Within the Reward Eras there are quarterly increments that we can analyze as key timing elements. You can find these quarterly dates here: https://en.bitcoin.it/wiki/Controlled_supply. We only have a single Reward Era of relevant value as the first Era included and extended period of time where price was virtually $0.00. Breaking the Bitcoin chart into these quarters provides a delineation of it's extended price history. The two most striking observations that can be made are that of mean reversion and pattern repetition.
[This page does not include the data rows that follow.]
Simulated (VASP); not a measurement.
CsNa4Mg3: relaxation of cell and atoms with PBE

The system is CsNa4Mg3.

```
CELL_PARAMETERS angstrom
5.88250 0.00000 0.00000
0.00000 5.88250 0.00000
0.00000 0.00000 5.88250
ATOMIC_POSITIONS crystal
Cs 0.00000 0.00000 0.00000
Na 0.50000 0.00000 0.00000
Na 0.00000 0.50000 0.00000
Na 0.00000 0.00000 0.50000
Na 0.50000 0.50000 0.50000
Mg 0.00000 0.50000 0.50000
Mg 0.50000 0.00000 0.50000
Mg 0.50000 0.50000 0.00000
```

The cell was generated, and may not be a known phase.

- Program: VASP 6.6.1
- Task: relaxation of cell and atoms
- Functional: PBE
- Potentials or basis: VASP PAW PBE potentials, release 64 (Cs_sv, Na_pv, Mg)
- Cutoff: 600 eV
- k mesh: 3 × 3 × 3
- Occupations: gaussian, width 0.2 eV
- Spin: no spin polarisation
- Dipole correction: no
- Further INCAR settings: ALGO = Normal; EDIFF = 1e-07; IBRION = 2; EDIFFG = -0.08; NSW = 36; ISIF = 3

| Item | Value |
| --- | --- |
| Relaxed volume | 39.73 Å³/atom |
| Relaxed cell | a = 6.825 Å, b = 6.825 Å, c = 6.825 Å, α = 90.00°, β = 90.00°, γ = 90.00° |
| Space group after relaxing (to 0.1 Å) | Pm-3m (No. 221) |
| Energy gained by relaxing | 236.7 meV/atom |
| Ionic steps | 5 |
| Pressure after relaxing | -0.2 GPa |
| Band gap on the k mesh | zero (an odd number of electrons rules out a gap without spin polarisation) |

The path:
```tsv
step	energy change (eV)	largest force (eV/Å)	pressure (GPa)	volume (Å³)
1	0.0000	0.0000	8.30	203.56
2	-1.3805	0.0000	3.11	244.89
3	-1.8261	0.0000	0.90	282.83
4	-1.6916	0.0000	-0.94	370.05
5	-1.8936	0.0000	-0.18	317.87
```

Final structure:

By starting a ray at the beginning of the halving event in on 11-26-2012 and extending it through the first quarter we can establish a mean fair value. The last 4 years of Bitcoin have witnessed amazing and cataclysmic events including the MTGOX fiasco, Silk Road hacks and Fed selloffs, and Winklevii pump. Despite these market shocks price has returned the fair value mean established in the first quarter of the Reward Era.
By looking in isolation at the first quarter of the current Reward Era and then expanding the view to the Reward Era as a whole a repetition of Bubbles can be observed. Long time Bitcoin enthusiasts will know that the 2013 bubbles were not the first and second in Bitcoin's history but more like the third and fourth overall. In spite of both these Bubbles the overall fair value of Bitcoin price reverted back to an increasing fair value mean.
So what can we draw from this? No actionable conclusions yet; only observations to carry into the next Reward Era. It would behoove traders to take note of the tenor of price action during the first quarter of the new Reward Era to see how the change in supply suggests a new fair value trajectory over the course of the remaining three quarters. This I believe is the most prescient observation of supply fundamentals and price. It is also possible that two bubbles will occur; the first perhaps occurring in the first quarter, the second occurring in the second, with the final quarters consolidating to the mean. The latter of these observations is the most subjective as it will entirely depend on the emotions of traders.